Third on our list of potential breakout players is the one you probably haven’t thought about much, because unlike most players on Michigan’s team, he isn’t a lock to be a future NHLer (isn’t that a great sentence to say). Ciccolini was a 7th round pick, which isn’t nothing, especially for NHL hockey. Peasant hockey programs like Bowling Green (that's right, it's #HateWeek) would kill to have a 7th round pick on their roster, because that still speaks to real talent. It’s just in Ciccolini’s case, he’s lost in the shuffle because he’s not a top 100 pick, which is the new standard now, apparently.

When he entered the program, Ciccolini was decent news, though, because Michigan wasn’t nearly the talented team that they are now. He put together a promising freshman season, scoring 11 points in 26 games, and I hoped he would make a leap forward as a sophomore with the better talent joining the roster. That didn’t really happen. He scored a nearly identical 12 points in 24 games, down in the assists column, though his goals perked up from 1 to 7 (mostly the result of his shooting regressing to the mean, from 3.6% in 2020 to 18.9% last year).

But just because Ciccolini didn’t make the leap didn’t signal that he was a bad player. He was a very solid top nine winger, and every NCAA team could use players like that on their roster. It’s just a question of whether Ciccolini can get to the next level and move beyond “decent”. Right now, Ciccolini is a forward with a decent shot who works hard, and can generally be trusted to chip in here and there. But he’s not a player who drives a line, and he’s not someone who jumps off the screen.
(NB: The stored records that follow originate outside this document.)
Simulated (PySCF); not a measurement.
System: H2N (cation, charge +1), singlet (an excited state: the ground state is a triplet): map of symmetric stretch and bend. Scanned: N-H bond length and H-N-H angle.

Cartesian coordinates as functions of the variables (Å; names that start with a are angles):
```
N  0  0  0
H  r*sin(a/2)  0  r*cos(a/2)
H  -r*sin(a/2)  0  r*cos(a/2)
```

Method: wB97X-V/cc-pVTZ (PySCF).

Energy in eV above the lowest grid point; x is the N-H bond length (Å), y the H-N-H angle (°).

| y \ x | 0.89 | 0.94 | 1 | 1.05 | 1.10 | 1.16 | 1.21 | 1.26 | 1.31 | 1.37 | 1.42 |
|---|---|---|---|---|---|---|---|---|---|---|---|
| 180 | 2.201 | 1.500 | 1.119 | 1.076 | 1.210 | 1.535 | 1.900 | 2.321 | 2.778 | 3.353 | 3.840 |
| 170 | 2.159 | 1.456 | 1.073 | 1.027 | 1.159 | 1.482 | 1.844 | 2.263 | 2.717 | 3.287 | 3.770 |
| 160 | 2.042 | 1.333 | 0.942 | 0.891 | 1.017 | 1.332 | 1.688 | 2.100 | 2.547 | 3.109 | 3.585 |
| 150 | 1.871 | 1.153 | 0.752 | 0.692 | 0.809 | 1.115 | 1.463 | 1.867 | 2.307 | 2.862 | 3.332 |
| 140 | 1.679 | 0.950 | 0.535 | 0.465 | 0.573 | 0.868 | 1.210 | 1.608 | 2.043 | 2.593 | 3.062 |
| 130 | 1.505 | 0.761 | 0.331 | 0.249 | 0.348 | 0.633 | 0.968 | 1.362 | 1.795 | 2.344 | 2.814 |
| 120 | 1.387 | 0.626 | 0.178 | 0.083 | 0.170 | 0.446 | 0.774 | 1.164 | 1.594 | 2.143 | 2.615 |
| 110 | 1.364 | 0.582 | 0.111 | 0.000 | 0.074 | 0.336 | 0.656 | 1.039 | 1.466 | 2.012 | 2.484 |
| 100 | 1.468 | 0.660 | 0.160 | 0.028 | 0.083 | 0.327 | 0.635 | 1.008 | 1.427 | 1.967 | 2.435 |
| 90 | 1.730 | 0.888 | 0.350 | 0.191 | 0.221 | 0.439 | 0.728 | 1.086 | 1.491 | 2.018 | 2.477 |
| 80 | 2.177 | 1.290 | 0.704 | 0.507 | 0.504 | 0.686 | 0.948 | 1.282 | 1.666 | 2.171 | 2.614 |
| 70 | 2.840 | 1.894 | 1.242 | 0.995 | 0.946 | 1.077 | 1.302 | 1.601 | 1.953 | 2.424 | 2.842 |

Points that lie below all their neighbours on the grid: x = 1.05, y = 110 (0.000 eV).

Part of the reason the Vaughan, ON, native is merely “decent” may be that he played a lot with Johnny Beecher last season, and as you read in the centers section, Beecher has also struggled to drive a line and create offensive opportunities. I think Ciccolini would be better served as the third wheel with Bordeleau/Brisson or Beniers/KJ than he would be trying to make something happen with Beecher on the third line. Michigan tried that last season, and it didn’t really pop. Though it’s reasonable to expect improvement from Ciccolini as he ages into an upperclassman at the NCAA level, Mel also needs to put him in positions to succeed. The Bordeleau line in particular could use a player to bang around down low and score goals around the net. Goals like these:

If Ciccolini can commit himself to playing the netfront, he could fit on either of Michigan’s top two lines. And if that happens, a big uptick in production is likely.

Season Expectations: Ciccolini was always going to be a 3- or 4-year player, and now we’re starting to approach the conclusion of that age range, where the fruits of maturation should come for the Wolverines. I’ve already made my case for Ciccolini to play in the top six, and if it happens, I’d hope to see Ciccolini in the 25-point range over a full season. If he’s back with Beecher on a third line, a reasonable hope would be 15 or 20 points, assuming some improvement with age.

 

A wild Nolan Moyle appears in his usual habitat [JD Scott]

Nolan Moyle

Year: Senior

Height/Weight: 6’2”, 185

NHL Draft Position: -----

Stats: 4-3-7 in 25 games, 9.1% shooting, +1

This write-up is very similar to Van Wyhe’s yesterday, and you may remember Moyle being quoted often in that one, so I’ll keep it short. Moyle is GVW But A Winger. He’s a scrappy winger who plays with an edge and makes Michigan harder to play against. His hustle, heart, and determination is what we mean when James Earl Jones says “Midwestern values” on the Jumbotron before football games.

Moyle plays good defense, he bangs around in the corners, he retrieves pucks, and he can kill penalties. The offense isn’t there outside of greasy goals, and he’s mostly been the same player since he arrived in Ann Arbor three years ago (same can be said for GVW). Those greasy goals can be fun though:

This is from a couple years back, but it’s still my favorite Moyle memory, and it epitomizes the Moyle-GVW-Raabe (RIP) line: you’ve got tight checking along the boards that leads to an OSU turnover, then Van Wyhe gets it to the crease, and a sprawling Moyle chips it in. If he didn’t get a little ice on his sweater and didn’t hit an opponent, it wasn’t a proper shift from Moyle. I don’t expect him to be any different than the same guy he’s been since 2018-19, but that sort of player is a nice piece to have on a roster otherwise lacking in grit and physicality.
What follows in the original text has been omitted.